Peter Cole-Adams – No strategy is less flattering to a government than playing a waiting game. The appearance of impotence is unbecoming and, if the wait ends in failure, downright humiliating.

John Howard and Alexander Downer are locked into just such a wait-and-pray approach to the East Timor issue. With the security situation in the territory deteriorating, they have invested all their hopes in a United Nations-sponsored process, which is supposed to allow the East Timorese people to decide their future in July. This means they have also invested a lot of their own credibility in the capacity and willingness of the Indonesian Government to maintain security and a semblance of fair play.

Just at the moment, this seems a perilous gamble, and Downer and Howard know it. A note of impatience has crept into their tactful rhetoric, although it has fallen well short of the anger that critics thought appropriate after last week's killings in the East Timor town of Liquica. Indonesian soldiers are reported to have participated in, or at least done nothing to prevent, the violence.

Howard said he hoped the Indonesian Government did not have a sinister agenda ("I prefer to believe now it doesn't," he added), and admitted to a "worry about discipline in sections of ABRI [the armed forces]". Downer said flatly the Indonesian military was not providing sufficient security and called on it to act impartially.

Privately, senior Government sources say that, while they believe President Habibie is sincere about offering the East Timorese autonomy or allowing independence, they fear the Government and the ABRI chief, General Wiranto, have little control over some military elements in East Timor and at the regional command based in Denpasar, Bali.

They suspect Jakarta of being disingenuous in its response, or lack of it, to repeated Australian representations on the issue of disarming the East Timor militias. "In their hearts they think the pro-integrationists need a capacity for self-defence," said one source.

Despite these doubts and fears, and the mounting mayhem in East Timor, Canberra insists there is no sensible alternative to the process put forward by the UN. The next test of that is due on April 22, when the foreign ministers of Indonesia and Portugal meet at the UN in New York.

If they agree on the autonomy proposal that Jakarta is to present to the East Timorese, the way will theoretically be clear to start sending a substantial confidence-building UN presence to help organise and monitor some form of ballot to discover whether the East Timorese want to remain part of Indonesia or be independent.

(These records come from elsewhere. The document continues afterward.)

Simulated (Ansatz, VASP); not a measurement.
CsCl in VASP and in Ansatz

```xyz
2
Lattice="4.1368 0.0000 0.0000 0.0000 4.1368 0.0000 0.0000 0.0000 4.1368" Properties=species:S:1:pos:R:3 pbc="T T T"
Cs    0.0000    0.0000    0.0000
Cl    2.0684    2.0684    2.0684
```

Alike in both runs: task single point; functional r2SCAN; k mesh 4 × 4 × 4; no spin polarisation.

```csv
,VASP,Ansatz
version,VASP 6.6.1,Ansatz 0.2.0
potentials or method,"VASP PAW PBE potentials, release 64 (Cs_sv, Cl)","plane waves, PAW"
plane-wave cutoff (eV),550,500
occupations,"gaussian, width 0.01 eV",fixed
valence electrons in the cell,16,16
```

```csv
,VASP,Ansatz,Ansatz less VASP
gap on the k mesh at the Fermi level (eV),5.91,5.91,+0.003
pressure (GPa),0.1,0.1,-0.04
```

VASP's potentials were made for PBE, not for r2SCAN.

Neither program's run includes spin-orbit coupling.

The role of the UN team, which would involve Australians, would be essentially civilian, although it might include some soldiers or police with specialist qualifications. Preparations are well advanced and the hope is that, once the UN people are on the ground, tensions will ease.

Downer is adamant there is no chance the Indonesians will accept an international peacekeeping force in the territory, at least not unless and until it opts for independence.

As he put it recently: "If you want to send a peacekeeping force you have to have [a country] willing to receive it, otherwise you are going to declare war on them ... Indonesia does not, at the moment, want such a force and would not agree to one."

By Thursday, he was adding a firm rider. Given Indonesia's rejection of any international interference in what it regards as internal affairs, he argued, Jakarta must accept its responsibility to act impartially to restore security in East Timor.

However, apart from stamping its diplomatic foot a little more emphatically, and offering to contribute to the proposed UN presence, the Australian Government gives no sign that it has a Plan B should the security situation in the territory deteriorate to the point where a ballot is not feasible.

A senior official admitted privately this week that this could happen and warned that, if it did, Indonesia, beset by problems elsewhere in the archipelago, might simply walk out, leaving the East Timorese to a civil war.

There is another scenario: instead of packing their kitbags, the local ABRI troops, with or without Jakarta's blessing, might back the pro-integrationist militias in waging all-out war on pro-independence guerillas to ensure that the territory (or at least the part adjoining West Timor) remain part of Indonesia. After all, a lot of their colleagues have died there.

Either way, it doesn't bear thinking about. But Australians may yet have to.